To provide financing to keep this new bank going during the transition, the Dodd-Frank law set up an “Orderly Liquidation Fund” at the Treasury Department. Any losses to this fund must be “repaid from recoveries on the assets of the failed firm or from assessments against the largest, most complex financial institutions,” said Gruenberg, adding that taxpayers will not be allowed to bear any loss from such a resolution. He continued,
The OLF does address a critical issue to prevent a system-wide collapse, as we saw with the Lehman bankruptcy, because it provides an emergency source of liquidity to allow the bridge financial company to complete transactions that provide real value and prevent contagion effects.
Another big hurdle the FDIC faces in protecting subsidiaries of failed firms is that many of those subsidiaries are located abroad. This requires American regulators to work closely with foreign governments and align their policies to prevent regulatory incompatibilities from exacerbating a crisis, as was the case in 2008. According to Gruenberg, this means working most closely with authorities in the United Kingdom, where many subsidiaries of U.S. financial institutions are located. “Working with the authorities in the U.K. … we have examined potential impediments to efficient resolutions in depth, and are, on a cooperative basis, in the process of exploring methods of resolving them.”
Given the alternatives, the FDIC’s plan sounds like the best of all worlds. It allows for the government to resolve failed institutions in an orderly way, without bailing out those firms. Shareholders and executives would be given the boot, and the firm would be turned over to a new set of owners while still being kept in private hands. Indeed, the whole purpose of this speech was to give a warning to big banks and those who lend to them that in the future, failing will come with consequences.
However, not everybody is convinced. Most Republican lawmakers remain opposed to Dodd-Frank and seek to repeal it. According to a report issued last year from Republican members of the House Financial Services Committee, these critics aren’t confident that taxpayers won’t be on the hook for bank losses while failed institutions are in receivership. They argue that in an extreme circumstance, the FDIC and Treasury will not stick to the law’s mandate that taxpayers’ funds not be used to pay back creditors and will instead force the public to make failed banks’ creditors whole.
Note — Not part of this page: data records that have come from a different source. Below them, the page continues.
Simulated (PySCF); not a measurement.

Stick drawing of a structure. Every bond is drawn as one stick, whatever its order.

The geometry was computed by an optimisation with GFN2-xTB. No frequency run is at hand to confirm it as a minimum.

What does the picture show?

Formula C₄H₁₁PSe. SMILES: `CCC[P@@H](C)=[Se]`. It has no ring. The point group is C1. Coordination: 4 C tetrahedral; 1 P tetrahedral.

But if we can’t trust government officials to follow the law, debating the law at all seems like a waste of time. In the heat of the moment, this plan to wind down giant institutions is the best we have. Of course, finding a way to break up the banks may be the best path to making sure 2008 never happens again. But it’s hard to see how to do that without aggressive government intervention — something I doubt House Republicans are ready to endorse any time soon.